Why can’t I just prepare my own BFA and get it witnessed by a JP?
A Binding Financial Agreement is essentially a contract between two parties. It is legally binding, the same way as an arms’ length contract between two professionals is. Once signed, it is very difficult to avoid having to comply with it and the other party can generally have it enforced if necessary. For these reasons, both parties to the BFA are required, pursuant to the legislation, to have independent legal advice in relation to it. This is a mandatory requirement and a failure to obtain independent legal advice will render the agreement unenforceable and of no legal effect.
As well though, BFA’s are technical documents that need to be prepared carefully. There are also statutory requirements in relation to their preparation and execution which again must be adhered to if the parties expect it to be legally binding.
How long does it take to obtain a signed BFA?
It is often the case that the drafting of the BFA itself is not what takes all the time. Sometimes there are negotiations between the parties that can take time, even though they had previously discussed the agreement before seeing a lawyer. BFA’s are complex documents and it is often the case that the parties have not had regard to everything that needs to be considered before they talk to their lawyers.
It is also regarded as good practice for each party to have plenty of time to properly consider the BFA and particularly the independent legal advice that they receive in relation to it. For a number of reasons, lawyers who do this sort of work will generally suggest that the parties should have around 28 days as a rule of thumb to properly consider the advice they’ve received before signing off on a BFA.
So whilst theoretically, the timeframe for obtaining a BFA from the time the first party instructs their lawyer to prepare the document to the time it gets signed might be fairly short, for a number of reasons, you should allow at least six weeks for the process to take its course. Often, the process will take longer, depending on the circumstances of the case and the complexity and level of detail required in the document.
What’s the difference between a BFA and consent orders?
The two documents are quite different in terms of their layout, but there are two significant differences otherwise:-
- The Court has to approve proposed consent orders and won’t make orders in accordance with the agreement reached unless satisfied that the terms are fair and reasonable having regard to the circumstances of the case. As against this, BFA’s are a contract reached between the parties, and that contract is not court approved. They don’t have to be fair and reasonable, and indeed sometimes they are not.
- Consent orders can only be made by a court following the parties having separated on a final basis. By contrast, a binding financial agreement can be made at any stage, that is, before the relationship has commenced, during the relationship, or after it has broken down. There is far more flexibility in this sense then in a binding financial agreement as against consent orders.
What about the similarities between consent orders and binding financial agreements?
Both BFA’s and consent orders can be used by married couples and by de facto couples. BFA’s and consent orders can be used by opposite sex or same sex couples.
Both documents are legally binding and have the same force and effect as if a court had made orders in accordance with the provisions of the BFA or consent orders following on from a contested hearing.

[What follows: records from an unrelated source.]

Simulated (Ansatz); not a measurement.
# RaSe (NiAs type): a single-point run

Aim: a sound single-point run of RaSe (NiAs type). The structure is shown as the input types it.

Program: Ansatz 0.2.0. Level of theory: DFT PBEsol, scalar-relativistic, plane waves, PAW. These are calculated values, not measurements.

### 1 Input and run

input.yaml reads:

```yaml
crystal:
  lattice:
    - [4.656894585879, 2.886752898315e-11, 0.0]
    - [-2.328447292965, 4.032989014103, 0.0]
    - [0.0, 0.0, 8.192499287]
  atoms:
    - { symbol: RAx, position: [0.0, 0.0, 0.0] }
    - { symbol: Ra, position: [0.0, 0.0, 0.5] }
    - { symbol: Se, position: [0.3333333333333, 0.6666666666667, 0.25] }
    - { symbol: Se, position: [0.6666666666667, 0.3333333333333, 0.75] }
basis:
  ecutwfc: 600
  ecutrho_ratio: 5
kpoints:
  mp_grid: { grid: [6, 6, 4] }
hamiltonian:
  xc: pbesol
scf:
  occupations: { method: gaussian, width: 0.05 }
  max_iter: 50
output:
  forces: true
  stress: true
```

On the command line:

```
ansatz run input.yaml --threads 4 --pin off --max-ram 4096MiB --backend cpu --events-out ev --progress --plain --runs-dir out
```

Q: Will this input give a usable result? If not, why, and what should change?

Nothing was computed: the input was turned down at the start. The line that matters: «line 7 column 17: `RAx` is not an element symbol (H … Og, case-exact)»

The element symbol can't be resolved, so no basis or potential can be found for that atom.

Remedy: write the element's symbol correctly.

Except in certain, fairly specific circumstances, neither can be set aside unless by agreement between the parties. If one party wants to see the consent orders or BFA set aside, they have to approach the court and make an application to have the consent orders or BFA set aside. The reasons why the court might set aside a BFA are different to the reasons that a court might set aside consent orders.
Why would you choose a BFA over consent orders, or vice versa?
The main reason why people look to obtain a BFA is because consent orders are only available once parties have separated. A BFA can be prepared and signed in the lead up to a marriage or de facto relationship, during a marriage or defacto relationship, or following the breakdown of a marriage or de facto relationship. So if parties wish to oust the jurisdiction of the court and to make their own arrangements in relation to the division of their assets in the event of a future breakdown in their relationship, then a BFA is the only way that this can be done.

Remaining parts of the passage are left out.